Press Release
February 19, 2014

GOCC Watchdog Reprimands PRA about Reclamation Approval Process
Agrees with Villar that national interest should prevail over 'commercial value' or potential profit

The Philippine Reclamation Authority (PRA) received a mouthful of stern reminder from the Governance Commission for Government-Owned and Controlled Corporations (GOCCs) or GCG, which is the monitoring agency governing it, during the recent inquiry conducted by the Senate Committee on Government Corporations and Public Enterprises led by its chairperson Senator Cynthia Villar.

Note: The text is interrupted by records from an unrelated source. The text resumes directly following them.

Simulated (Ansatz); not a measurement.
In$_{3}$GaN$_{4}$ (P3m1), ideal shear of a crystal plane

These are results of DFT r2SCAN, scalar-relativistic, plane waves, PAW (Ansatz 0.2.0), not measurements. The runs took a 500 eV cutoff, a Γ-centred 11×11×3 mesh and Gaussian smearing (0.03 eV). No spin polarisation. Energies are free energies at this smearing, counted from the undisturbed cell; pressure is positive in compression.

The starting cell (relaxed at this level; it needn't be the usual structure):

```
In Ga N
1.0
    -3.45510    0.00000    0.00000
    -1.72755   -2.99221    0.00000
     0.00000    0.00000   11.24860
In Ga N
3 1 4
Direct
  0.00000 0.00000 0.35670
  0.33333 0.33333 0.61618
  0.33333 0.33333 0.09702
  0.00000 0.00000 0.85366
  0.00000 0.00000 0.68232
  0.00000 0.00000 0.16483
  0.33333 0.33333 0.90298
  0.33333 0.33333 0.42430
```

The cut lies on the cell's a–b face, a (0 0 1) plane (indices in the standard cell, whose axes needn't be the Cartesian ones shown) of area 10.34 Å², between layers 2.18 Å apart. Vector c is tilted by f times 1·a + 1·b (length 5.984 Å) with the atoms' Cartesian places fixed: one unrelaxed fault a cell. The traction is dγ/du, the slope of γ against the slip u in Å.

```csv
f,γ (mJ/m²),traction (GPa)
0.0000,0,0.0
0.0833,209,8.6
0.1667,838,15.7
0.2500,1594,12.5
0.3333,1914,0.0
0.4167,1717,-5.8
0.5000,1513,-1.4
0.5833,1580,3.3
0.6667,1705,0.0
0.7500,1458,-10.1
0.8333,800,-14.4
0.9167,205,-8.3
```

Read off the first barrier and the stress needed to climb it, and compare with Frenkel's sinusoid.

The PRA has been subject to public scrutiny and criticisms regarding its National Reclamation Plan, which include over 100 reclamation projects covering 38,000 hectares, 38 of which encompassing 26,234 hectares or 70% will be implemented in Manila Bay.

"The only impetus that drives the PRA in pushing for reclamation is apparently huge potential investment as PRA seems to rely heavily on this and not on the exercise of promoting public interest. Is huge potential investment a concern or area of expertise of PRA?" Villar asked during the Senate inquiry.

While Atty. Jose Gonzales, PRA's Assistant General Manager for Legal & Administrative Services, cited in the Senate hearing that the national reclamation plan is "nothing more than a blueprint and not an implementation plan", PRA's five-stage process in identifying reclamation projects does not take into consideration national interest and lacks public consultation.

"It is the obligation of the PRA (as a regulatory body) to actually define a national reclamation plan, more than just a actually provide the country with a plan that takes all national interests into consideration," said Cesar Villanueva, Chairman of GCG. As a GOCC, GCG has monitoring and supervising authority over PRA. He cited that GCG has been asking the PRA board to submit it as a requirement of their yearly performance evaluation.

Villanueva added that what is needed is a "true development plan" that does not only take into account the technical or economic feasibility of a reclamation project. GCG also criticized that five-stage process of PRA, particularly the parts where the feasibility study and consultation process are done by a private sector group and identified proponent--the independence and fairness of which is compromised.

"If there is a proponent already that means PRA is already pushing this with a private sector proponent and the main drive of that would have to be profit...feasibility studies are done in ways that become lucrative and viable depending on who are pushing for it," said the GCG chairman.

PRA admitted that it does not have the financial capacity or capability to conduct pre-feasibility study and consultation. But according to GCG, PRA should spend its budget to hire its own experts to do its own studies and develop a national reclamation plan after consulting all those involved.

"The PRA is in charge of coordinating all policies and project when it comes to reclamation. The entire country depends on them when it comes to their commissioned projects. All government agencies and the public have to depend (on the fact) that PRA does it job," said Villanueva.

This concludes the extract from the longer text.